The World Bank says the Maldivian economic outlook faces potential risks due to external and fiscal vulnerabilities, and increased debt risks could arise if fiscal reforms are not implemented.
In its twice-a-year update titled ' Scaling Back & Rebuilding Buffers, the latest Maldives Development Update', the Bank noted that tourism and other major industries are seeing a slowdown.
It said that despite an increase in tourist arrivals, factors such as lower spending per tourist and shorter stays have tempered the positive impact on overall GDP growth.
The forecast also highlights the need for fiscal consolidation in the country, which is expected to impact real household incomes due to subsidy reforms, and a decrease in government spending and investment.
In its update, the Bank cautioned of the risks of rising public debt, which stood at USD billion, equivalent to 122.9 percent of GDP in 2023.
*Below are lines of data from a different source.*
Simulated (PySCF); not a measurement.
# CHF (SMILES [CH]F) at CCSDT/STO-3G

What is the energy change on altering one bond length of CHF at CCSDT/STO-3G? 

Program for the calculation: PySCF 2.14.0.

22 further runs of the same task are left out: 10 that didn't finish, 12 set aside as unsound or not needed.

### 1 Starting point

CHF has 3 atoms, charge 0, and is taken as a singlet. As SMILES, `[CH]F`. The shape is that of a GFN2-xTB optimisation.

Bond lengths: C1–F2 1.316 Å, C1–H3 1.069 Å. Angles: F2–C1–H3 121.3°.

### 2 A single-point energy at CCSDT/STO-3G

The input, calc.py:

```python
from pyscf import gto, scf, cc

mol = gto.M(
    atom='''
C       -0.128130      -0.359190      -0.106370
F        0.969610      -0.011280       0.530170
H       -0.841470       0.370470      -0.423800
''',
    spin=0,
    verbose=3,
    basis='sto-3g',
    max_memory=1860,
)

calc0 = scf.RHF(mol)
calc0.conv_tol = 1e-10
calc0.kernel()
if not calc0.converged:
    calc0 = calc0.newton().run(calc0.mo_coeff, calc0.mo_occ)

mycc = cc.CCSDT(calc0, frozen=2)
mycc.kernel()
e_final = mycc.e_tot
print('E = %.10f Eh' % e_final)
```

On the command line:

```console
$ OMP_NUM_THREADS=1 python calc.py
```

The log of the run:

It noted that without a comprehensive fiscal adjustment program, public debt is likely to rise in the medium term, posing debt sustainability risks. The rising debt obligations could lead to further external vulnerabilities, testing the country’s ability to service its external debt. Average annual debt servicing needs are projected at $512 million for 2024 and 2025, followed by a spike of $1.07 billion in 2026.
The continued reliance on expensive external debt, without fiscal reforms, carries a high risk for economic stability. In addition to spending cuts, Maldives' debt and fiscal sustainability require a reprioritization of public spending and improved revenue mobilization.
The report emphasizes the urgency for the government to implement its recently announced fiscal reform agenda, including clear communication with all Maldivians for successful implementation.